Balance struck between keeping electricity costs low for customers and ensuring adequate investment

The Commerce Commission has released its final decision on the default price-quality paths (DPPs) which apply to 15 of New Zealand’s regulated electricity lines companies for the period 2020-2025.

The price-quality paths set out the maximum revenue the monopoly lines companies are allowed to earn from their customers and the minimum quality standards they must meet, measured in terms of power outages on their networks. Electricity distribution costs make up about a quarter of an average residential consumer’s monthly bill.

Deputy Chair Sue Begg said the final decision strikes a balance between the need to minimise electricity distribution costs for consumers, while ensuring a stable regulatory regime where lines companies have incentives to invest in their networks to maintain reliability and meet the long-term needs of their customers.

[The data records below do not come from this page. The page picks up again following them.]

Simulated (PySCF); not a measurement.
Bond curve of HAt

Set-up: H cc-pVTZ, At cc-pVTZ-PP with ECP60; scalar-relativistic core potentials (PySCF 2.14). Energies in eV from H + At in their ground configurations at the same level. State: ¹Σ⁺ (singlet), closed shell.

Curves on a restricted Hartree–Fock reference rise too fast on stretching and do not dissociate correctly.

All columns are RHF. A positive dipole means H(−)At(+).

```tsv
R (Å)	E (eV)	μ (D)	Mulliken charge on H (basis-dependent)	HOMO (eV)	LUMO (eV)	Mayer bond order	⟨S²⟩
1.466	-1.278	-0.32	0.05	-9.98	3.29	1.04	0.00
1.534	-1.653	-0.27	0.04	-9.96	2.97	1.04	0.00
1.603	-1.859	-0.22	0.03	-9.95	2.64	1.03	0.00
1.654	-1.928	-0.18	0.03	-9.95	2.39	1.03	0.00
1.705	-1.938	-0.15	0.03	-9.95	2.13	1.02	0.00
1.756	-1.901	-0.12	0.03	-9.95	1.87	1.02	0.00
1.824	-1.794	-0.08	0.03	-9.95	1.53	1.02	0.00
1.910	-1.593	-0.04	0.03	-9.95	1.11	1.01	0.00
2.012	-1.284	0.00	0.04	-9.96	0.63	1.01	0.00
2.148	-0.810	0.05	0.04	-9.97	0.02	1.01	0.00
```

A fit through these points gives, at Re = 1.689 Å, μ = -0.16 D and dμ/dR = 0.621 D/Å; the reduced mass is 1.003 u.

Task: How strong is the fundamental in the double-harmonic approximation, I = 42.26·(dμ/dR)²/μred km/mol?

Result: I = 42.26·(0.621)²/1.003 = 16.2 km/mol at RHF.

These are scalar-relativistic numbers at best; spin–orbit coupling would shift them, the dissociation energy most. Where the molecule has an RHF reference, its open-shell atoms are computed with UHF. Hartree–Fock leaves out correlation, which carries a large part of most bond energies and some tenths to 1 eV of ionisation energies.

“For most customers, this reset will result in an initial reduction in distribution charges in April next year. This reduction is largely due to lines companies having access to cheaper finance due to low interest rates. Charges will then increase in line with inflation over the remaining four years,” Ms Begg said.

“For lines companies we have allowed for increased investment in their networks, with companies forecasting more than $2 billion will be spent on renewing ageing poles and wires and powering growing communities over the next five years.”

“We have also provided an innovation allowance of up to $6 million over the next five years for lines companies regulated under the DPP to invest in new practices and technologies as New Zealand moves to electrify the economy and reduce its carbon footprint. Lines companies have always been allowed to innovate under our regime, but this allowance provides an added incentive.”

The Commission has kept reliability standards broadly the same. This means lines companies will need to ensure customers do not experience any more power outages than they currently do.

Ms Begg said the Commission recognises the concern from some lines companies about the effect a lower cost of capital is having on their allowable revenue. However, the Commission is confident its decision still provides appropriate revenue to allow adequate investment in their networks. The decision at this time not to investigate amendments to the cost of capital rules, which had been proposed by some lines companies, took account of the need for certainty in key aspects of the regulatory regime as well as whether there were any exceptional circumstances justifying the inclusion of these proposals in our review.

The DPP comes into effect on 1 April 2020 when changes in revenues will flow through to prices for consumers. The impact of the price-quality path reset varies across lines companies and regions. Graphs showing the impact of the reset on individual lines companies’ revenues and consumer bills can be found here.

A copy of the final decision is available on our website.

A map of all local lines companies broken down by region and the type of regulation they are subject to can also be found on our website.

Background

Under the Commerce Act, the Commission regulates monopoly infrastructure providers, including most local lines companies, to ensure they deliver strong and sustainable services for the long-term benefit of consumers.

The Commission’s price-quality regulation sets rules about how much the lines companies can earn from their customers and the minimum reliability standards they must deliver. The companies must also publicly disclose information about their financial and physical performance of their networks to increase transparency. Community-owned lines companies are exempt from price-quality regulation.

The Commission only sets the maximum overall revenue these companies can earn each year and does not control what lines companies charge individual consumers or what electricity retailers charge their customers. We expect that electricity retailers will be transparent on the extent to which changes in distribution changes are reflected in a consumer’s bill, consistent with the Electricity Authority’s Guidelines for communications about price changes. The Electricity Authority’s guidelines can be found here.

Default price-quality paths compared to customised price-quality paths

DPPs are intended to be a relatively low-cost regulatory option and are not designed to meet the exact needs of every lines company. Where more significant infrastructure investment might be needed, a customised price-quality path (CPP) is likely to be a more suitable option as it can be tailored to a lines company’s specific circumstances. Powerco and Wellington Electricity are currently on CPPs.